Apart from the burden imposed by the sulphur cap, Vietnamese ship owners are facing other difficulties, including managing outdated shipping fleets and having limited access to capital, despite the high potential of the local maritime sector.

Speaking of the status of shipping fleets in Vietnam, Bui Van Trung, secretary general of the Vietnam Ship Owners’ Association remarked that Vietnam’s shipping fleet consists mainly of old and outdated ships, many of which are 15 years old or older, putting local ship owners and the country at a disadvantage amid fierce competition with newer ships owned by foreign rivals.

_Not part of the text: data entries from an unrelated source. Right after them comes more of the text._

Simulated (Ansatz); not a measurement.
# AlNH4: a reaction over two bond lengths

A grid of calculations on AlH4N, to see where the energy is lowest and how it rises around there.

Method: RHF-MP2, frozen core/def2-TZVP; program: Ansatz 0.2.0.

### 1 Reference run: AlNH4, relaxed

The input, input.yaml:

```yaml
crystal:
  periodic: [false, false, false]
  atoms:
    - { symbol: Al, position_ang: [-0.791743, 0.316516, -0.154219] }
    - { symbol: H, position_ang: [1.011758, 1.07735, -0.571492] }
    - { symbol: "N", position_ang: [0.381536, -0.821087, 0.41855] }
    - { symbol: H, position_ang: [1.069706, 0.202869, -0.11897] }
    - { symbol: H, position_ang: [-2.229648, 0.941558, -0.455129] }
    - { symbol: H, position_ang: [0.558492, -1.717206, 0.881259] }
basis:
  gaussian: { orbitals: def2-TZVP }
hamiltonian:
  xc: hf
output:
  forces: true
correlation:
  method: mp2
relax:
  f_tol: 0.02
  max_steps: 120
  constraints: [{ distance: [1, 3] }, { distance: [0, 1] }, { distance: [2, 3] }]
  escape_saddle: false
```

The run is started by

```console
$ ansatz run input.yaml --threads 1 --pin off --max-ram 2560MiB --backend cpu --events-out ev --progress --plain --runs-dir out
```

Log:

Besides this, domestic shipping firms, mainly those operating on a small scale with low profitability, have had difficulty mobilising capital to modernise and improve their shipping fleets. The shortage of skilled employees has also hampered their growth. Yeow Hui Leng, group project director of Asia Pacific Maritime, said Vietnam has developed significantly over the past three decades despite economic headwinds and global uncertainties. This rapid economic growth has driven up the shipping demand. However, the country needs to overcome the challenges related to modernisation and strict maritime regulations, she stressed.

The Vietnamese shipping sector is growing steadily, with 81 million tonnes of cargo transported by the country’s fleet in the first half of 2019, a year-on-year increase of 16%.

Statistics from the Vietnam Maritime Administration indicated that between January and June, the country’s seaports handled 308.8 million tonnes of goods, up 13 percent year-on-year.